In this case, the volumes of money being circulated exceeds the supply of goods and services in the same market thus leading to an upward adjustment of prices in order to absorb the extra monies in the economy. But why is measuring inflation important in economies, one may ask?

Well, In the United States for example, the government factors in inflation when paying its citizens for programs such as social security and retirement benefits. This means that erroneous representation of inflation rates would lead to erroneous government financial projections.

This research paper has established that the CPI as used to measure inflation has several biases. As such, the study seeks to pinpoint the biases.

Biases as identified by the Boskin commission

In 1995, the US senate appointed the Boskin Commission to study the computation of CPI and reveal any biases that could exist therein. On December 1996, the commission issued a report which declared that several biases had led to an overstatement of inflation by 1.1 percent in 1996 alone and 1.3 percent in prior years (Gordon 4). Baker supports the Boskin Commission Report’s findings by stating that there is an approximate 0.5 %- 1.5% overestimation of inflation annually in the United States (1).

While explaining the biases that exist in the CPI, the report stated that the major cause of bias was the use of fixed weight index as a representation of the cost of living (Boskin Commission Report VI). According to the report, the cost-of-living Index should be ideally used as a reference point and should be attained using other research methods rather than through the fixed-weight index.

The report further states that, “the fixed-weight index exaggerates the effect of price changes on the cost of living, because it fails to allow for substitutions that enable consumers to avoid the full impact” (VI). This is especially so because as people become wealthier, they demand more products and services, to which the market responds by supplying more dynamic and diverse products and services. In such a situation, it becomes inherently challenging to use the fixed-weight index as a suitable measure for CPI.

Substitution Bias

According to QuickMBA, when prices of specific products rise substantially, consumers usually purchase a substitute cheaper product especially when their income levels remain fixed. The fixed-weight Index used to measure CPI however is not flexible enough to capture such substitution, and hence fails to accurately estimate the effect of price increases on consumer’s budgets.

Quality Bias

As technology advances, its use in the production of good and services improves and leads to improved production quality. As a result, services and products are more useful and last longer than was the case in the past. While the Boskin Commission Report (V) acknowledges that the CPI has been able to capture the effect brought about by quality changes in some products, it argues that a lot other products have been ignored by the Index.

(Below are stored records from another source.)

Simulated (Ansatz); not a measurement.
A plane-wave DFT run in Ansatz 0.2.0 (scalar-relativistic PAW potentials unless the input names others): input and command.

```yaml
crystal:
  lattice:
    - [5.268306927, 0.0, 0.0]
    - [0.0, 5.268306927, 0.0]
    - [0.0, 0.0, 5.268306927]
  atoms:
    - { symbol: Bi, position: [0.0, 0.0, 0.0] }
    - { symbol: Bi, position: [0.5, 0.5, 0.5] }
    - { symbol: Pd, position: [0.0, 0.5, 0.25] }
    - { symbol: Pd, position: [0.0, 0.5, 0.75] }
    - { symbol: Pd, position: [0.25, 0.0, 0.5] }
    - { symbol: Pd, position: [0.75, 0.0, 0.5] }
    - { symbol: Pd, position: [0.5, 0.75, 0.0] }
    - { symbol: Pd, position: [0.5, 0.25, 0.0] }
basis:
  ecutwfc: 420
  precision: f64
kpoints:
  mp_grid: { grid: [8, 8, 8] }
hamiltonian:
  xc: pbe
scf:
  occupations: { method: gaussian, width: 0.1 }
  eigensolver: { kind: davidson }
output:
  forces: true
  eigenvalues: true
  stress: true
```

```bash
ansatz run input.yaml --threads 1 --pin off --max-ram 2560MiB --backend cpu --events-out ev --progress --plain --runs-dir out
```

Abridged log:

This has eventually led to an increased quality-consideration bias across product categories. According to Schulkin, quality bias is often difficult to quantify especially in a market where competition lead most manufacturers to keep improving the quality of their products and services (1).

New product Bias

According to QuickMBA , the Index waits until new products become common in the market for them to be integrated in the Index (2). This in turn means that price reductions associated with the introduction of new products and oftentimes new technology is not captured or reflected in the CPI.

The Boskin Commission Report estimates that the bias occurring in the CPI by not factoring in new products introduced in the market sooner, amounts to an average of 0.25 percent bias annually (V). Notably, most new products are factored in the CPI almost a decade after they penetrate the market. By this time, their prices are markedly lower than the initial introductory prices they retailed in when they were first introduced into the market (Gordon 14)

The Boskin Commission report notes that on introduction of most new products, the prices are usually high, and the products not as good as they evolve later on in the product-development cycle. As the product matures overtime however, production increases, improvements on the product are made and eventually the product retails at reduced prices thus making a larger percentage of the population to afford the same. This however does not excuse the delayed incorporation of new products in

Outlet bias

According to QuickMBA, consumers usually shift from one purchase outlet to another based on the benefits earned from the outlets (4). With the advent of online retailers, more consumers are for instance opting to do their shopping online since they can earn points or discounts. Others have learned the benefits of buying their supplies in bulk and therefore have shifted from purchasing products from retailers and instead have joined wholesale clubs.

Schulkin observes that the availability of generic products which retail at lower prices, the presence of low price stores, and the increased use of mail orders as a purchase method where consumers do not have to pay sales tax, have increased the outlet options for the buyers (1).Usually, the CPI does not consider such changes in purchase behavior, which occur when the consumer have many retail options offering different prices. As a result, the compiled index becomes a biased representation of household spending across the country.

Others

Schulkin also observes that in addition to the four main biases identified in the Boskin Commission report, using the Fixed-Weight Index to measure inflation ignores the many discounts availed to consumers in a given economy (2).

Examples include cash rebates offered when people use their credit cards, promotional prices offered for airline tickets during the low-travel season, promotional prices for products and services and the countless coupons offered to the consumer market by different manufacturers trying to promote their products or services in the market at any given time.

Notably, the CPI is calculated by factoring in the after-tax prices of products and services in an economy. However, it fails to consider the benefits accrued by the taxes. As Schulkin notes, tax proceeds are mainly used by the government for spending in law enforcement, welfare, infrastructure development, deficit reduction and spending in education among other social issues (1).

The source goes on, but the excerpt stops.